In a Better Place

Poems of Metamorphosis

By Margaret Van Every

A fan of Margaret Van Every’s poetry for many years (I read her book Saying Her Name three times), I am delighted to review her new poetry collection In a Better Place: Poems of Metamorphosis (February ’24). Here the word “metamorphosis” refers to our final transition. This book is the finale to her two earlier books that in her own words describe “many changes from child to teenager to woman to mature woman to the beginning of cronehood.”

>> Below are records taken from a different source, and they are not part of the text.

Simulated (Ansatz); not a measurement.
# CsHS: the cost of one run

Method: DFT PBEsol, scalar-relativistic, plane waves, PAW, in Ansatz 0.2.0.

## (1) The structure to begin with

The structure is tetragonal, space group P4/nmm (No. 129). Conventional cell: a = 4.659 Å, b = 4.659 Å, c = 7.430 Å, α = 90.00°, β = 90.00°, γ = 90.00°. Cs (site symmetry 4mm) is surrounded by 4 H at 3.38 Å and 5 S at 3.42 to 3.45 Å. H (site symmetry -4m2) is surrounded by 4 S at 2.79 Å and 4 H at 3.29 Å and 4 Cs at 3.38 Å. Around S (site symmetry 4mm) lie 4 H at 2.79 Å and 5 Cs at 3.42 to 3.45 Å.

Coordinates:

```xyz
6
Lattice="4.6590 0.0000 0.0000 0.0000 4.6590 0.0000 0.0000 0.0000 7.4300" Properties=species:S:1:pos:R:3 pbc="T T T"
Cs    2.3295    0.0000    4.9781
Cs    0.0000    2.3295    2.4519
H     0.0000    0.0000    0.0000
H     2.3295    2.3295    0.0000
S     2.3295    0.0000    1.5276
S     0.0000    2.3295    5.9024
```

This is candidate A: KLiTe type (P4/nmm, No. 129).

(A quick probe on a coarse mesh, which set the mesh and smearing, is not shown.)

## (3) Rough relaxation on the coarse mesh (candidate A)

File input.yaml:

Her 31-syllable, 5-line tankas often present the essence of a longer poem written to the same topic on the opposing page. One of my favorites has caused me to reflect on my own life, as do many of this poet’s ponderings on this stage of life:

now near the end

I realize

doors I didn’t open

for lack of keys

were never locked

Poems poignant, thought provoking or heartbreaking are interspersed with comic relief as in this excerpt from “Death, Be a Lover Not a Friend.”

 . . . Be a lover,

take me quickly, do not linger.

What’s the point when I’m so

willing? Let’s elope, we’ll vanish

in the night before they know . . .

Having been caretaker for my husband, I identified fully with these lines, which in an earlier stanza of the poem “Death Comes Home,” reflect upon the anticipated loss of the poet’s husband:

living with him now

a form of living alone

yet when he’s gone

I know I’ll mourn

the empty space he occupied

The concluding stanza of the poem presents conflicting emotions at the moment of separation:

his frail hand in mine

I watch the labored breath

until the final expiration

I sigh for two—

relief and liberation

In resolution, the poet puts our mortality in its proper place in creation, with poems dedicated to the whole chain of nature: a feral owl, a pack of canines, a grasshopper, a mosquito, a frog. A moth flattened high on the wall haunts her, and we zoom out from wild turkeys foraging in autumn leaves to a bobcat watching them from the shadows. But in the end, what she asks for is expressed beautifully in the book’s last poem, “Negative Space.”

When I am dead let me be

the negative space that occupies

your living rooms—that surrounds

your table and fills the air

separating bed from ceiling. I want

to be the emptiness that caresses

and defines the architecture of

your life. I will lean against the verticals,

lounge atop the horizontals, preserve the

angles, edges, distances between and

among. On your favorite forest path,

I’ll be the light and the vibration that

set apart the trees, granting each

form its due. Nothingness is something.

Let me stay a presence in my absence.

In a Better Place: Poems of Metamorphosis sold out at its Ajijic book launch but is available on amazon.com, as are Margaret Van Every’s other books: Holding Hands with a Stranger, Saying Her Name, and A Pillow Stuffed with Diamonds. Saying Her Name and A Pillow Stuffed with Diamonds are available locally at Diane Pearl’s Gallery.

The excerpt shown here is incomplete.